This morning, the Senate banking committee voted 16 to 7 to reconfirm Ben Bernanke as the Chairman of the Federal Reserve. Now the full Senate must also agree that Bernanke should keep his job. I was watching a news show this morning that implied the Senate could balk and decide not to give the Fed chair a second term. That's just sensationalist banter, however. There's no way Bernanke's reconfirmation will fail.
Don't get me wrong: I think there are a fair number of Senators on both side of the aisle that do not like the job Bernanke has done. Some wish he'd anticipated the crisis better and taken more action sooner. Others think he hasn't done enough to help Main Street recover and reduce the very high unemployment rate. But it wouldn't be Washington without politics.
Let's look at the situation from each political party. First, would Democrats really spurn President Obama by rejecting his nomination? That would weaken the President's credibility in the eyes of the public. It would also make the party appear to be strongly divided. There's no way a majority of Democrats would let that happen.

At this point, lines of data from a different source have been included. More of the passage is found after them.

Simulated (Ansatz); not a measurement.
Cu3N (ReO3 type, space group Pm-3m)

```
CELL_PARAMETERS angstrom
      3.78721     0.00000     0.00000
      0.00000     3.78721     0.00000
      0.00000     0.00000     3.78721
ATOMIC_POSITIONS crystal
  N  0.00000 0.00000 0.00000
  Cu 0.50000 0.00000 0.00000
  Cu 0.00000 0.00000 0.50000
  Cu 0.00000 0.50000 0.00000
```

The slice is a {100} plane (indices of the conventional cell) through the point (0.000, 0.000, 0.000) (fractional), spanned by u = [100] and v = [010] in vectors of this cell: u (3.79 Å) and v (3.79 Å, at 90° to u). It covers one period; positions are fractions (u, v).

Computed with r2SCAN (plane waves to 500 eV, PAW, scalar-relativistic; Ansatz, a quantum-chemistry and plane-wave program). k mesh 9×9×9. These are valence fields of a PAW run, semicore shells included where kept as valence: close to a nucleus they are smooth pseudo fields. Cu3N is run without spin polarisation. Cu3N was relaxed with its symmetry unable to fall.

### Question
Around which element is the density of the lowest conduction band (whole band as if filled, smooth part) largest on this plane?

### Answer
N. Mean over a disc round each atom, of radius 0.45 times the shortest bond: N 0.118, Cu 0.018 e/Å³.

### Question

How about Republicans? They might love to stick one to Obama, right? Not under this circumstance. If they reject Bernanke, then Obama gets to pick someone new. Remember President George W. Bush appointed Bernanke, who identifies himself as a Republican. Do Republicans really believe they'll be happier with a different Obama pick than Bernanke? If they do, then they're kidding themselves. Deep down, they must believe they would be a lot better off with Bernanke than any alternative the President might suggest.
Those who vote against Bernanke will likely be fringe figures in either party who throw politics to the wind. That's a precious few, and certainly not enough to create a filibuster. So the next time you hear news pundits going on and on about how there's a chance that Bernanke might not get reappointed, you might as well turn down the volume, because they're talking nonsense.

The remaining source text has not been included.